I am looking for something similar, such that when Javascript is executed by WebKit, I could have it log everything to its console, or I could hook into events that would occur when every part of the Javascript code that is being executed.

Ariya of PhantomJS said that WebKit does not currently provide this ability: https://github.com/ariya/phantomjs/issues/11404#issuecomment-19435558

There may be a way to do this via remote debugging, but it seems geared toward the inspector UI/typical case of UI debugging vs. just logging or calling a method on a listener or listeners at each point in the JS execution (i.e. why write something that can act as a remote debugger just to have it constantly send requests to step through each line just to log it when there could be a way to do that in WebKit itself?). So, I'm wondering if there is something that could be added to WebKit to make either one of these possible (and just logging each line of the executed stack to console in a way that could being redirected to stdout when run via PhantomJS would be fine, I think).

The use case is that I'm running Jasmine tests in a terminal (in OS X) and I want to be able to turn on something that logs Javascript that is being executed to stdout. I know that this may seem out of scope, but it would really help those that want to write and test Javascript in terminal only without a user-driven debugger.
Comment 1 Radar WebKit Bug Importer 2013-06-14 09:37:20 PDT
<rdar://problem/14156744>
Comment 2 Antoine Quint 2013-06-14 18:46:40 PDT
There are JS tools that can instrument your code to do what you want (from what I understand anyway). Have you seen http://siliconforks.com/jscoverage/?
Comment 3 Gary Weaver 2013-09-11 18:00:19 PDT
Thanks, but I'm not looking for a code coverage utility.

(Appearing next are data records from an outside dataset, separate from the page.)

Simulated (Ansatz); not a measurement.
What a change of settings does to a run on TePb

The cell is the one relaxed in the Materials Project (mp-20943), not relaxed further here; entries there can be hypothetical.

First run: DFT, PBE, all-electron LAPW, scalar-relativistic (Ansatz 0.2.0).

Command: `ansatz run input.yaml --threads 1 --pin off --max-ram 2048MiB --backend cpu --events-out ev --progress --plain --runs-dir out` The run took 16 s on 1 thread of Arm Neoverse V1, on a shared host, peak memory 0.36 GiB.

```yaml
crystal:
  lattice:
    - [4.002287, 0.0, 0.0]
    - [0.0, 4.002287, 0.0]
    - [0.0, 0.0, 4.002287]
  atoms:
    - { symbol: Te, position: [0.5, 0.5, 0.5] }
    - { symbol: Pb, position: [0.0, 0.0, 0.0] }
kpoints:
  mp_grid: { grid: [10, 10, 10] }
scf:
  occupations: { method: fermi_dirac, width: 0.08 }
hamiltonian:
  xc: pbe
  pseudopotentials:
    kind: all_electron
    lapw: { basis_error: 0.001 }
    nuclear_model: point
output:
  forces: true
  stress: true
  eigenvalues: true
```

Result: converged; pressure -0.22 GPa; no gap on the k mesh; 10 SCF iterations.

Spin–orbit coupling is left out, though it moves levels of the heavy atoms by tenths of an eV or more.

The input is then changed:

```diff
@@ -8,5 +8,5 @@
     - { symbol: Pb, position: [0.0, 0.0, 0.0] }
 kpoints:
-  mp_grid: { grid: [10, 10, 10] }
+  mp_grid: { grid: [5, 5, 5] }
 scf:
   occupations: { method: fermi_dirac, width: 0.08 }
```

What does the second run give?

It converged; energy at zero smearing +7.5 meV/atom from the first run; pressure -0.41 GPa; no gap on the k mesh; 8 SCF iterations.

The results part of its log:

I wanted to be able to hook into Javascript execution to be able to write to console.out instead of debugging with the browser's developer tools. Having a way to trace the execution to the console (or in the case of PhantomJS, it could log it to the terminal console) and filter it also would be awesome.

It isn't enough to just use Javascript to do it. Here are two attempts I made:

The first tried to hook into the function prototype, but that is bad news- AngularJS and similar don't play well:

https://github.com/garysweaver/autolog.js

The second just changes the JS code you give it to log to console:

https://github.com/garysweaver/noisify

It would be really helpful to have something instead like these that are offered in Ruby, but to do it via the Webkit API, since it isn't likely to be added in Javascript anytime soon:

http://www.ruby-doc.org/core-2.0.0/TracePoint.html
http://www.ruby-doc.org/stdlib-2.0/libdoc/tracer/rdoc/Tracer.html
http://www.ruby-doc.org/core-2.0.0/Kernel.html#method-i-set_trace_func
Comment 4 BJ Burg 2015-11-20 13:46:32 PST
As a log-spam type thing, this is really out of scope for Web Inspector UI.